Planning to be sucessful..... Edmonton Journal/Calgary Herald
by Doug Roy on 04/27/10
SALVAGING HISTORY
High arctic rescue mission launched for Canadian war plane
By Keith Gerein, Calgary Herald
And Wieben knew it all had to be done within a short window of time in early spring -- a part of the year when there was still snow on the ground, but temperatures were mild enough to work in.
Slowly, with the help of some friends and neighbours, an assignment that at first seemed impossible began to move closer to reality.
First to sign up were Joe Gans and Brian Wilson, who set to work welding together a pair of long skis that would fit around the Canso's wheels. Norbert Luken then joined in, along with Henry Dechant and Doug Roy, who used aerial photos to sketch out a route through the tundra.

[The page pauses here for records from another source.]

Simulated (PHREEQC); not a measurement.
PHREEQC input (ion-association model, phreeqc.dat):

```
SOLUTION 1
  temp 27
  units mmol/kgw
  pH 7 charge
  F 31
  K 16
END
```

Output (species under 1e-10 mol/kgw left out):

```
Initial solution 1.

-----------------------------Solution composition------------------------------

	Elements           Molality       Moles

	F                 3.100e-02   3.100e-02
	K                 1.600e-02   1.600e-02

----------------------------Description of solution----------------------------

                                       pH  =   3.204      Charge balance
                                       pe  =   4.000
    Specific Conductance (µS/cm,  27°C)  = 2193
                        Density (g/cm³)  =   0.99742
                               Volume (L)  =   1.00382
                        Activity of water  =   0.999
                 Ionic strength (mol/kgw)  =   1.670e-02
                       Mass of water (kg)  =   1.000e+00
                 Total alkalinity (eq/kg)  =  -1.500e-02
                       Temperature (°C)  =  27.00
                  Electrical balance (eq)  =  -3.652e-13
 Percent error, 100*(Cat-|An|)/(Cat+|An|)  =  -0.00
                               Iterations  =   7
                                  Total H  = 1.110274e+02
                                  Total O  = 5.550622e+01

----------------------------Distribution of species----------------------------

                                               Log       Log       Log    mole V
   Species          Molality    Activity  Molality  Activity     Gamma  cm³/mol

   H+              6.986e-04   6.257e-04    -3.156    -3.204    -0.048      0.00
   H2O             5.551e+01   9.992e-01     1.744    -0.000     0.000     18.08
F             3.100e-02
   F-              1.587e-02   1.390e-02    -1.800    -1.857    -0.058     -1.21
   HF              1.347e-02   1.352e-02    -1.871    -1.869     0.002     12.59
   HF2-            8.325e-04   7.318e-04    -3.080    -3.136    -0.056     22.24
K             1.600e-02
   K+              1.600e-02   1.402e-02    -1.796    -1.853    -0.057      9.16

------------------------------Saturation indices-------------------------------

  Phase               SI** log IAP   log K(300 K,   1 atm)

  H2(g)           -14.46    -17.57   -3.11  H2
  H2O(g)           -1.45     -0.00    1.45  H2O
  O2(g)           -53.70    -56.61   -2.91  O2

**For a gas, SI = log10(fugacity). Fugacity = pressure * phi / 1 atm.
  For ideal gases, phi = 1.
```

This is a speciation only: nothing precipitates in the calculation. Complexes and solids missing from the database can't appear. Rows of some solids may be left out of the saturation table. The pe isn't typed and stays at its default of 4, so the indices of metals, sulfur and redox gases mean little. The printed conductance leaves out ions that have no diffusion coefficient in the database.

The skis would allow the plane to slide across the snow, but the group also needed a machine strong enough to pull the plane, yet light enough to avoid damaging the tundra.
For help, Wieben visited a local seismograph services firm, which had a light track machine called a Yanmar. The firm's owner, after hearing Wieben's story about the mission, agreed to loan the vehicle at no charge. It was to be the first of several occasions the group received charity from people they barely knew.
Finally, during the first week of April 2008, Wieben, Gans, Luken and Wilson set out for Inuvik in a pair of one-tonne trucks and trailers carrying all the equipment.
Arriving in the Arctic town 48 hours later, the group used snowmobiles, the Yanmar and the help of a local guide, Albert Frost, to trek out to the plane.
Over the next five or six days, the men camped in Frost's tent beside the aircraft, working in limited daylight and -35 C cold to prepare the Canso for its journey.
Once the skis were securely attached, the first part of the moving operation called for the Yanmar to pull the plane across the frozen lake to the south shore.
The machine worked, barely, but progress was agonizingly slow. Carrying such a load, the Yanmar could travel six kilometres per hour. The group had to leave the plane on the lake overnight and come back the next day to finish the trip.
Even more difficult was the next leg of the journey -- traversing 30 kilometres of tundra to the Dempster Highway.
No longer on the smooth surface of the lake, the Yanmar struggled in the deep snow. To get anywhere, the men were forced to go ahead with their snowmobiles and pack down the trail.
"After two days, we were only halfway across the tundra," Wieben recalls. "It was taking us a lot longer than we expected and we were in a bit of a race. There was a forecast of warm weather coming and we knew we had to be off the tundra before the snow melted."
By that time, Dechant and Roy had flown to Inuvik to help. In town, they contacted a local business owner who agreed to send out a driver with a snow-cat, a bigger and more powerful machine than the Yanmar. Such service could have cost up to $10,000, but the owner refused to charge Wieben's crew anything, agreeing instead to take a free ride on the plane if it ever became airworthy.
At 11 p.m. the next day, the plane made it to the highway.
"That was a great moment," Roy says. "It was a celebration to have accomplished that much, even though we knew we had a long way to go."